This article will bring you the procedure for mixing and placing concrete in detail.
For a better understanding, read part 6 here.
Table of Contents
Construction Joints
Concrete cannot be placed continuously in most cases.
Construction joints must thus be provided only where necessary.
Such joints can be a source of weakness.
They should be carefully located and formed, and their number should be kept to a minimum.
Joints should be vertical or horizontal wherever possible.
Vertical joints must be in a straight line with rigid stop ends in the formwork, designed to accommodate projecting reinforcement without temporary bending or displacement.
To prevent grout loss, foam plastic strips and adhesive tape are wrapped around the bars.
When the formwork is removed, the horizontal joints are level and show a straight line.
Before beginning any concreting, the position of construction joints should be determined.
Column joints are generally made as close to the beam haunching as possible.
Beam and slab joints should typically be made in the center or within the middle third of the span.
Preparing for next pour at a construction joint
Before placing new concrete against a construction joint, the joint surfaces should be thoroughly roughened and cleaned to remove all lost material and laitance.
Should not cause any disturbances to the coarse aggregate.
The joint surfaces should be wet, but there should be no free water on the joint surfaces or anywhere else where fresh concrete will be placed.

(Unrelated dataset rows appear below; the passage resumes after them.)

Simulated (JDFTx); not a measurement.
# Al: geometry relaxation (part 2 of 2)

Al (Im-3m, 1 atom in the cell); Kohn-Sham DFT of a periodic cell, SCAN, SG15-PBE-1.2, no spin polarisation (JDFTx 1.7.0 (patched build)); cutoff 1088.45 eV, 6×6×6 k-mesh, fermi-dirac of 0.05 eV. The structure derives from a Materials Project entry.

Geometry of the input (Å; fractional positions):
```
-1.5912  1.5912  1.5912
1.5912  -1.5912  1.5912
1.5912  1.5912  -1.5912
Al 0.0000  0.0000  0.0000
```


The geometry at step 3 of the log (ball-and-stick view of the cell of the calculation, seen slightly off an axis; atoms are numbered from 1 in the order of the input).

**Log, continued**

The following procedures should be followed when cleaning the concrete face of a construction joint to receive concrete:
2-6 hrs :Use a soft brush
6-24 hrs : water jet
24 -72 hrs : wire brush
Over 72 hrs : Scabbling
Movement Joints
To allow movement, discontinuous joints, also known as movement joints, are used. This is usually done to protect the concrete structure and other building components from damage.
They can be completely discontinuous or free-movement joints, with complete freedom of translation and rotation.
They can also be partially discontinuous, allowing objects to move freely along or around some axes while limiting or stopping movement along others, transferring force along those axes.
Both types of joints may be required to perform additional functions, such as water exclusion above and below ground and in water-retaining structures.
Form joints only as directed, and:
a) Do not allow concrete to enter any gaps or voids in the formwork, as this will render the movement joints ineffective.
b) Do not allow concrete to impregnate or penetrate any compressible joint filler materials;
c) Do not pour concrete on both sides of the joint at the same time.
Joint fillers and Sealants
The chemical composition and intended usage of concrete joint sealants and joint fillers are dissimilar. Standard Specification for Elastomeric Joint Sealants (ASTM C 920) defines sealants as “cold-applied elastomeric single or multi-component materials used for sealing, caulking, or glazing operations on buildings, plazas, and decks for vehicular or pedestrian use, and construction types other than highway and airfield pavements and bridges.”
The basic function of a joint sealant is to keep out water, dirt, and debris. Sealants are often composed of polyurethane, silicone, or acrylic, and are soft and flexible. They are intended to expand and interact with the joint. Hard-wheeled vehicles, carts, and pallet jacks will cause a sealant-filled joint to deflect, leaving the junction’s edges vulnerable. This causes the edges to break and spall. Repairing spalled joints can be a costly undertaking. Repairing a joint is projected to cost four times as much as filling the joint with the right material in the first place.
Joints in industrial floors that are prone to heavy and/or hard-wheeled traffic should be filled with a semi-rigid joint filler; a sealant should only be used to fill isolation joints at walls or columns and under racks that are not subject to traffic. Epoxy and polyurea semi-rigid joint fillers restore the continuity of a concrete floor whose surface has been sliced into joints. Because they are composed of hard, relatively rigid materials, joint fillers prevent damage to joint edges caused by the impact of harsh wheels and high loads.
Moreover, due to their rigid structure, joint fillers cannot be stretched laterally. If joint fillers were made of flexible materials, they would deflect under load like sealants do, rendering them incapable of protecting the joint edge. Do not be deceived by the high percentage elongation or expansion value of a joint filler. While joints widen as a result of slab shrinkage, they do not lengthen. Since joint filler cannot expand as the joint widens, the only other option is for the filler to detach or split.